Latest update November 5th, 2024 1:00 AM
Sep 01, 2013 Letters
Dear Editor,
To simply sit and watch you, Minister Priya Manickchand, steal the show and grab the headlines whenever our young people excel in their examinations, is tantamount to fraud. The truth is, your government has neglected our schools and only university.
There’s no need to remind the general public about the deplorable state of Guyana’s only university (UG) and the fact that your government has refused to invest our tax dollars in ensuring that students have proper computer labs, libraries, modern classrooms, qualified lecturers etc. Madam Minister, the list of your government’s neglect of our schools is very long. So, I’m just going to ask you to either pull your stockings up or take a final bow as our country’s Minister of Education.
In reading about the conditions of dozens of primary and secondary schools around Guyana, it makes me question your competence as the relevant minister. Or, is it that politics will continue to take center stage in our schools? If the latter is so, then the conclusion is obvious that the PPP regime is out to destroy anything with a PNC stamps, ie: President’s College and dozens of Multilateral Schools.
I wish to remind you of your promise to the nation (on behalf of your boss, President Ramotar) that your government would present laptop computers to the top 1% students who wrote the 2013 National Grade Six Examinations. At a press conference you said that the president, “was extremely pleased and extremely proud of our children and said that each child falling in the top one percent will be given a
laptop.” Please, don’t tell us that 173 students have to wait another six months before receiving their computers. What a shame that they did not receive it during their August break, as they’re now preparing to return to school.
Further, reading your response to concerns expressed by opposition elements over the high failure rate in English and Math was like a deja vu experience with state officials in places like Alabama and Mississippi as they responded to civil rights activists with language infused with hubristic arrogance. Imagine the person who supposedly is responsible for ensuring that every kid in Guyana receive a good
education, do well in school, provide adequate resources and counseling so that improvements and results are mirrored across all segments of the population, making snide remarks that implies that the constituents of the opposition did not value education. One does not need an interpreter to discern
a racist jibe, and we should not allow diplomatic protocol to deter us from calling it for what it is. Yes, admittedly there is a problem that require the intervention of all concerned with the development of education in Guyana, but when the Minister Responsible for Education proceed to use what is undeniably a racist stereotypical jibe to explain away these failures, yes, it is deja vu Alabama circa 1960 all over again. The constituents you crassly and prejudicially use one the most popular and profane stereotypical implications to insult have a history of producing some of the best minds this nation has produced. From their midst emerged the first pioneering local educators who traveled to the homes of
parents back in the day to encourage them to send their kids to school, because they recognize the importance of Education in a developing Guyana. How dare you, Ms. Manickchand?

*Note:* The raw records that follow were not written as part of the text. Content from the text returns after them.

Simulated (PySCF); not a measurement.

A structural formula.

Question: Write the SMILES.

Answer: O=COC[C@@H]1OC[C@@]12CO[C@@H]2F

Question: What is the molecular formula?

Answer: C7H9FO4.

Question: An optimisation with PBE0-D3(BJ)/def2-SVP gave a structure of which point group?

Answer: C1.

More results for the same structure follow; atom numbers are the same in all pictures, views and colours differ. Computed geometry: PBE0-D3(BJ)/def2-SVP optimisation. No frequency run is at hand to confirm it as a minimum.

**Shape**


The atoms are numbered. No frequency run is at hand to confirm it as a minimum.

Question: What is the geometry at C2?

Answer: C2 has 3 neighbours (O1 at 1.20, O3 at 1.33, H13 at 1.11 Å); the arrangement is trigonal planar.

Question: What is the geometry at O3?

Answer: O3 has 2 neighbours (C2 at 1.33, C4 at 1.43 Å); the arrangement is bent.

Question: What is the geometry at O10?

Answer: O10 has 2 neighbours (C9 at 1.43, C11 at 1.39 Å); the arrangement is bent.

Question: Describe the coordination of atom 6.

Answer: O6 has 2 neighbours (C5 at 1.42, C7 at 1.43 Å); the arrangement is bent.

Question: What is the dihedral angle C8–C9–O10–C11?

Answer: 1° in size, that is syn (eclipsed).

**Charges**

Concerned Guyanese interpreted your comment as a wake up call for African Guyanese to take control of development in their communities. I agree with them, but I also believe that it represents a microcosm of your Party’s Administrative Policy, whether in the rule and administration of justice, social welfare or economic opportunity. What it shouts loudly to the population segment in question is that you do not feel that you have any responsibility to them. That they have no rights or concerns which you are duty bound to recognize, respect and empathize with.
Finally, as the parent of a teenage boy attending Queens College (QC) who is about to enter the 3rd Form, I find it to be particularly troubling that to date he and many other students are not in receipt of their book list. This is their third year, and the incompetence is odious. Imagine school reopens this coming Monday, and no word from the school. Mind you, I’ve been reliably informed that it’s not just at QC that this problem continue to affect the education of our children. Again, I say shame on your ministry and your government.
Mark A. Benschop
October 1st turn off your lights to bring about a change!